Although this model is currently favoured by the majority, at that moment, application software delivery meant software binary, such as EXE program which is designed to be installed and run on the customer's PC. On the other hand, the infrastructure (such as server and network) is very static and set up beforehand. Therefore, SDLC doesn't tend to include these infrastructures in the scope yet.

Software delivery on the cloud

A few years later, smartphones (such as iPhone) and wireless technology (such as Wi-Fi and 4G network) became widely accepted, and software application also changed from binary to the online service. The web browser is the interface of the application software, which need not be installed anymore. On the other hand, infrastructure becomes dynamic, since the application requirement keeps changing and the capacity needs to grow as well.

Virtualization technology and Software Defined Network (SDN) make the server machine dynamic. Now, cloud services such as Amazon Web Services (AWS) and Google Cloud Platform (GCP) can be easy to create and manage dynamic infrastructures.

Now, infrastructure is one of the important components and being within a scope of Software Development Delivery Cycle, because the application is installed and runs on the server side, rather than a client PC. Therefore, software and service delivery cycle takes between a few days to a few weeks.

Continuous Integration

As discussed previously, the surrounding software delivery environment keeps changing; however, the delivery cycle is getting shorter and shorter. In order to achieve rapid delivery with higher quality, the developer and QA start to adopt some automation technologies. One of the popular automation technologies is Continuous Integration (CI). CI contains some combination of tools, such as Version Control Systems (VCS), build server, and testing automation tools.

VCS helps the developer to maintain program source code onto the central server. It prevents overwriting or conflict with other developers' code and also preserves the history. Therefore, it makes it easier to keep the source code consistent and deliver to the next cycle.

The same as VCS, there is a centralized build servers that connects VCS to retrieve the source code periodically or automatically when the developer updates the code to VCS, and then trigger a new build. If the build fails, it notifies the developer in a timely manner. Therefore, it helps the developer when someone commits the broken code into the VCS.

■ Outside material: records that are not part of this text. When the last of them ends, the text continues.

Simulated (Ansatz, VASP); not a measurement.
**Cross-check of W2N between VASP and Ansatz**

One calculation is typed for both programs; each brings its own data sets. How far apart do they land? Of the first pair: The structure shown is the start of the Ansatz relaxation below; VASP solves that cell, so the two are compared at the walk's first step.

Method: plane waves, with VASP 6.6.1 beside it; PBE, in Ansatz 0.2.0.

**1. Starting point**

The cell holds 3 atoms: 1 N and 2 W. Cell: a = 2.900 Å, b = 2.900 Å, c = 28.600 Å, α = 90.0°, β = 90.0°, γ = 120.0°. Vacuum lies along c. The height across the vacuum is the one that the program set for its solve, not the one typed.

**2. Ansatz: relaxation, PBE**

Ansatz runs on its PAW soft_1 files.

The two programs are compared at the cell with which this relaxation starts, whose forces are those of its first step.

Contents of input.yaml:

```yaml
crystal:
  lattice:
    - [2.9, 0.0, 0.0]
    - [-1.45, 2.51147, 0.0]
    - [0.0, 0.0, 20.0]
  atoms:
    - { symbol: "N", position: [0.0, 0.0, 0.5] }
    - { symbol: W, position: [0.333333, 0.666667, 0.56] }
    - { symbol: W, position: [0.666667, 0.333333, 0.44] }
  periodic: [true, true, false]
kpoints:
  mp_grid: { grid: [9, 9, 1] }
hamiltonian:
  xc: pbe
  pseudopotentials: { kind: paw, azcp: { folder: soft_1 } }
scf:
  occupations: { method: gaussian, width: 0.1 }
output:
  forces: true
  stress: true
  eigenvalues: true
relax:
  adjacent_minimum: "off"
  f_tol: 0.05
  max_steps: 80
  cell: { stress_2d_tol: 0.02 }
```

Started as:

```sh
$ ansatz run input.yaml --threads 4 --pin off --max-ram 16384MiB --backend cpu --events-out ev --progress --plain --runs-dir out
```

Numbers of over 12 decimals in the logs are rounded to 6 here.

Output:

Testing automation tools are also integrated with build server that invoke the unit test program after the build succeeds, then notifies the result to the developer and QA. It helps to identify when somebody writes a buggy code and stores to VCS.

The entire flow of CI is as shown in the following diagram:

CI helps both the developer and the QA not only to increase the quality, but also to shorten archiving an application or module package cycle. In an age of electrical delivery to the customer, CI is more than enough. However, because delivery to the customer means to deploy to the server.

Continuous Delivery

CI plus deployment automation is the ideal process for the server application to provide a service to customers. However, there are some technical challenges that need to be resolved. How to deliver a software to the server? How to gracefully shutdown the existing application? How to replace and rollback the application? How to upgrade or replace if the system library also needs to change? How to modify the user and group settings in OS if needed? and so on.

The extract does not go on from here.